Jewelry art probably suffered more significant damage during the time of massive sales of cultural heritage by the Soviet government in the 1920-1930s than any other field of art. The acute shortage of funds faced by the young Soviet power gave birth to the idea of solving financial problems at the expense of cultural valuables, which led to a gaping lacunae in the history of art in general and of Russian jewelry art in particular. The Russian jewelry industry was unparalleled in the second half of the 19th century and early 20th century. Advances in production, as well as increased demand for valuables, led to the creation of true masterpieces in the jewelry field. Ten to twenty years later, the jewels were barbarically ripped out of these works of art. In the best cases, these invaluable monuments of art were sold abroad. The famous Easter eggs made by the House of Fabergé — one of the most outstanding examples of Russian jewelry art — were among the masterpieces made with precious stones and metals that were stolen from national treasuries and museums.

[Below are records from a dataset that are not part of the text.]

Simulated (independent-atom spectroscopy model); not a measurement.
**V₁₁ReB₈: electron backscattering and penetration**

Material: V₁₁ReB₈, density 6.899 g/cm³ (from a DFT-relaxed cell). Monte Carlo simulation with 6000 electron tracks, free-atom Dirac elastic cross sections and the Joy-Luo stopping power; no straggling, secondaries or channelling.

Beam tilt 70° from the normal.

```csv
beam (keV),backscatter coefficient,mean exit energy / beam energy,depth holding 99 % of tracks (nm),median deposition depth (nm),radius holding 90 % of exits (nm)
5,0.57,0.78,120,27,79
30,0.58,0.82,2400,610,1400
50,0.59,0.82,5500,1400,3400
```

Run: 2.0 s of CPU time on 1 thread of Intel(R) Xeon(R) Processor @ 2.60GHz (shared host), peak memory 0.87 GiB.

The Fabergé phenomenon interests people to this day. The jewelry company established by Carl Fabergé in St. Petersburg in the last quarter of the 19th century had a well-established structure and huge creative potential. The firm very quickly won worldwide recognition. The Fabergé style is inextricably linked with the aesthetics of historicism. The great jeweler formed his artistic tastes in the second half of the 19th century, when the trend was to pay special attention to the cultural heritage of previous eras. Carl Fabergé, being a dedicated fan of classic styles, was no exception. A perfect example is his Cockerel Egg, one of the centerpieces of the museum’s collection. The egg was given by Tsar Nicholas II as an Easter gift to his mother, the Empress Maria Fyodoronova, in 1900, and became a kind of tribute to the outgoing 19th century. Fabergé intricately mixed historical styles when designing the egg, creating a combination which was surprisingly harmoniously and simultaneously colorful, decorative and elegant in a Russian way. The unexpected juxtaposition of baroque plasticity, the graphic style of Louis XVI, and oriental motifs made the Cockerel Egg practically the benchmark work of art of the era of Historicism.
The House of Fabergé created goods of all different denominations, from relatively simple products to very unique works of art. The best pieces, of course, were the items made to order for rulers and the aristocracy, but this connection with the imperial house and the high society of pre-revolutionary Russia subsequently played a fatal role for the House of Fabergé’s heritage. In the 1920-1930's, during the mass sale of property and masterpieces from museums confiscated by the Soviet government, a huge number of works with the Fabergé brand were either destroyed or sold abroad. This is why the most significant collection of works by the famous St. Petersburg jewelry house was started outside Russia.
In 1960, the American media magnate Malcolm Forbes (1919-1990) purchased a gold Fabergé cigarette case at an antique gallery. Forbes was a passionate collector of Fabergé rarities over the next thirty years, amassing a collection of more than three hundred Fabergé pieces. But following his death, his unique collection started to be sold off. First single pieces began to appear at auctions, but then the whole Forbes collection was put on sale by his heirs in February 2004. The integrity of this unique art was saved only by the Russian businessman Viktor Vekselberg, who completely bought out the Forbes collection, thereby re-filling a once-devastated niche in the cultural heritage of Russia.
Mr. Vekselberg established the Link of Times Foundation, which today possesses the Fabergé collection. This collection is unique in its size, typological and stylistic diversity, and is noteworthy for the highest level of mastery of its works, many of which have memorial significance. The core of the collection are the Easter eggs created by the orders of the Russian Emperor Alexander III (1845-1894) for his wife Maria Fyodorovna and his son, and by his successor, Nicholas II (1868-1918), for his mother and for his wife - the last Russian Empress, Alexandra Fyodorovna, the fourth daughter of Louis IV, Grande Duke of Hesse-Darmstadt.
The longtime Christian custom of giving dyed and painted Easter eggs became a real industry in the second half of the 19th century in Russia. Luxurious eggs made from porcelain, glass, semi-precious stones, and precious metals became real works of art. Fabergé Easter eggs, which were unparalleled in the originality of their ideas and craftsmanship, were the highest achievement of this genre.